Collisionless relaxation of a Lynden-Bell plasma

TL;DR

This paper investigates the collisionless relaxation process in plasmas with minimal Coulomb collisions, deriving effective collision integrals that explain how Lynden-Bell equilibria are dynamically reached and their implications for plasma behavior.

Contribution

It introduces a method to derive collisionless collision integrals with H-theorems, explaining the dynamic approach to Lynden-Bell equilibria in plasmas.

Findings

Lynden-Bell equilibria are fixed points of derived collision integrals.

Collisionless relaxation can be rapid with sufficient electric fluctuations.

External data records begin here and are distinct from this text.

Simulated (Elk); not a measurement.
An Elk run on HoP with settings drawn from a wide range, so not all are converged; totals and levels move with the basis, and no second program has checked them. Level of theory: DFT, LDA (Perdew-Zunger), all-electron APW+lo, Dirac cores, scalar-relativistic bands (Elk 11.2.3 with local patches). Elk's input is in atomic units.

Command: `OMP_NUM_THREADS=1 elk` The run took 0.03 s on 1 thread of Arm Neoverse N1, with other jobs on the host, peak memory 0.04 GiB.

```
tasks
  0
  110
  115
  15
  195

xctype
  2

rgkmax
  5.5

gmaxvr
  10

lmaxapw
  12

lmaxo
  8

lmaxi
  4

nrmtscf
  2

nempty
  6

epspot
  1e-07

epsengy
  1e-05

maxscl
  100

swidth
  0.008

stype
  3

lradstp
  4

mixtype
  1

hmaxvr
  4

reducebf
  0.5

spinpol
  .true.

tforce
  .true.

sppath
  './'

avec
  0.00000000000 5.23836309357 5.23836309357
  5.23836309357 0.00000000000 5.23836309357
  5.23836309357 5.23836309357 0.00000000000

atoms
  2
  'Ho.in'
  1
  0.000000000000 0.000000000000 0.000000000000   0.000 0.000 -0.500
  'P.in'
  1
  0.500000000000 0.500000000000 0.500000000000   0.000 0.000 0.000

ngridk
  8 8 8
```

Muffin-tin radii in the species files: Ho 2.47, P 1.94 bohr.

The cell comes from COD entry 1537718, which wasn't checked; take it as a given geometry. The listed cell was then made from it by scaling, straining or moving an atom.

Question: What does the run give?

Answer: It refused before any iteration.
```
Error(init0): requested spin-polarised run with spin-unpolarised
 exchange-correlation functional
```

The formalism recovers classical and quantum collision integrals efficiently.

Abstract

Plasmas whose Coulomb-collision rates are very small may relax on shorter time scales to non-Maxwellian quasi-equilibria, which, nevertheless, have a universal form, with dependence on initial conditions retained only via an infinite set of Casimir invariants enforcing phase-volume conservation. These are distributions derived by Lynden-Bell (1967) via a statistical-mechanical entropy-maximisation procedure, assuming perfect mixing of phase-space elements. To show that these equilibria are reached dynamically, one must derive an effective `collisionless collision integral' for which they are fixed points -- unique and inevitable provided the integral has an appropriate H-theorem. We describe how such collision integrals are derived and what assumptions are required for them to have a closed form, how to prove the H-theorems for them, and why, for a system carrying sufficiently large electric-fluctuation energy, collisionless relaxation should be fast. It is suggested that collisionless dynamics may favour maximising entropy locally in phase space before converging to global maximum-entropy states. Relaxation due to interspecies interaction is examined, leading, inter alia, to spontaneous transient generation of electron currents. The formalism also allows efficient recovery of `true' collision integrals for both classical and quantum plasmas.